If the Urban Renewal Board approves it, this year the city will offer something positively new: They will pay people to move here.

The plan is the much-praised brainchild of new Niagara Falls Community Development Director Seth A. Piccirillo.

Seth’s bold plan would have the city pay 20 people who received at least an associate degree within the past two years $3,492 per year toward student loan payments for two years if they move into neighborhoods deemed in effect “undesirable.”
Undesirable?

If you have to pay people to live there, what else could you call it?

If Seth has his way, $200,000 of federal Urban Renewal money - taken from people around the country in the form of federal taxes – will be spent - with about the usual waste - $140,000 going to pay college grads and $60,000 lost in handling costs - to administer the program.

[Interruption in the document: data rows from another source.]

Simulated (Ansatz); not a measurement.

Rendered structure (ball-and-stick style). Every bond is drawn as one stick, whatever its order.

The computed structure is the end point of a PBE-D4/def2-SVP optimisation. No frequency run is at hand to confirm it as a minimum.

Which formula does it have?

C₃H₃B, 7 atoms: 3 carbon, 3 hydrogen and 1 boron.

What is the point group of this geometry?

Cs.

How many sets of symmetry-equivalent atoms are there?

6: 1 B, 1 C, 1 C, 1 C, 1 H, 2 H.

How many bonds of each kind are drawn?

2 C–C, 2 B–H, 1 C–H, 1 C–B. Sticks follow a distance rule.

In order to get the money, young, bright, college grads would move into apartments in the Third Street area, near the Seneca Niagara Casino, Cedar Avenue, Fourth Street or Park Place, areas which possess blighted properties and have a high percentage of African Americans, some of whom have been there for years, work hard to pay their bills, could use an extra $3,492 per year themselves, and some of whom are college graduates themselves.

But if gentrification is planned – let’s be candid – are we are seeking mainly whites?

Paying young college grads to move into these mainly black neighborhoods would, according to what Mayor Paul Dyster told the Buffalo News, make the downtown neighborhoods, "not just affordable and cool but also safe to live (in)."
A youthful, bright, college grad himself, Seth announced to the young gentry he hopes to attract, "We want you to be part of our city. Tell us what you're looking for, and we'll find a way to provide it to you."
And pay you too.

I have a better idea.

If government can pay what they deem "desirable" people to move into certain neighborhoods, it might be cheaper to pay undesirables to leave. They will probably leave for less than it takes you to get people to move in.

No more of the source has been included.